Let’s be real about this thing they call “cancel culture”. The only people who need to worry about being cancelled is the Oxbridge set. The rest of us… we’ve spent a lifetime being cancelled, from that first redundancy, through unemployment and unpaid invoices for freelance jobs, to working in internet cafes and driving coffee machines, to that foot in the door, sticking labels on files all day long. There was no graduate job awaiting me after a three-year degree and the Masters that followed. No, I’ve spent my illustrious career being cancelled, living a life of monotony.

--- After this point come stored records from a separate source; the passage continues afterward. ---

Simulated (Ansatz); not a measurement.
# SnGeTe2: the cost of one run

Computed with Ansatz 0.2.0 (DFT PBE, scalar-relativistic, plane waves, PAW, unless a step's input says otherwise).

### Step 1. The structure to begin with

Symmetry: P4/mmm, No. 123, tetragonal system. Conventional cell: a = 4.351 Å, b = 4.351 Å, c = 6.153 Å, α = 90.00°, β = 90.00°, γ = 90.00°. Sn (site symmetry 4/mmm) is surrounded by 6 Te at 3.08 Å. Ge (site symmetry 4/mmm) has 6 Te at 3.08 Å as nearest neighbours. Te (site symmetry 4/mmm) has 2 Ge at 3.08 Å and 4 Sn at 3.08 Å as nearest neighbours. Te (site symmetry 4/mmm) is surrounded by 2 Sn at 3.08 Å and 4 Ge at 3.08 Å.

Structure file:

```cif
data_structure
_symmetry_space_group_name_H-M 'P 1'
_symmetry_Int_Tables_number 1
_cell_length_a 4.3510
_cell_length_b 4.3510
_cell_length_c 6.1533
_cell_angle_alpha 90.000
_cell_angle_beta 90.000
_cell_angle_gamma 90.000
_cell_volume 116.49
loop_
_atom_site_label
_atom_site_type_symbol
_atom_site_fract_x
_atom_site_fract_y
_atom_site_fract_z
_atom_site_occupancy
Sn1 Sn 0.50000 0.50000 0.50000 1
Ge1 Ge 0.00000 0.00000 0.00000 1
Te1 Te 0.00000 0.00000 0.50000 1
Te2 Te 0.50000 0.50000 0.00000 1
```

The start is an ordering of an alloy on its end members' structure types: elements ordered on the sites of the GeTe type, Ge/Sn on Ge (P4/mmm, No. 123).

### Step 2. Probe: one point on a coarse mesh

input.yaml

Let’s be real about “cancel culture”. Somebody like me, with a personality like mine, isn’t going to be given a publishing contract. I’m not going to be adopted by a literary agent, to be brought to the attention of the great and the good. Nor do I want to be, really, for I am content with this obscurity. Yes, for we cancel ourselves too, self-censoring, running for the hills whenever it gets too hot out there. Only the big-hitters need worry about being cancelled, for apparently uttering profound truths — usually profound only to themselves, and hardly true. The rest of us: we were already cancelled by the Oxbridge and Ivy League sets, who have appointed themselves the high priests and gatekeepers of cultural orthodoxy.

It’s not our fault if the shoe now sits on the other foot.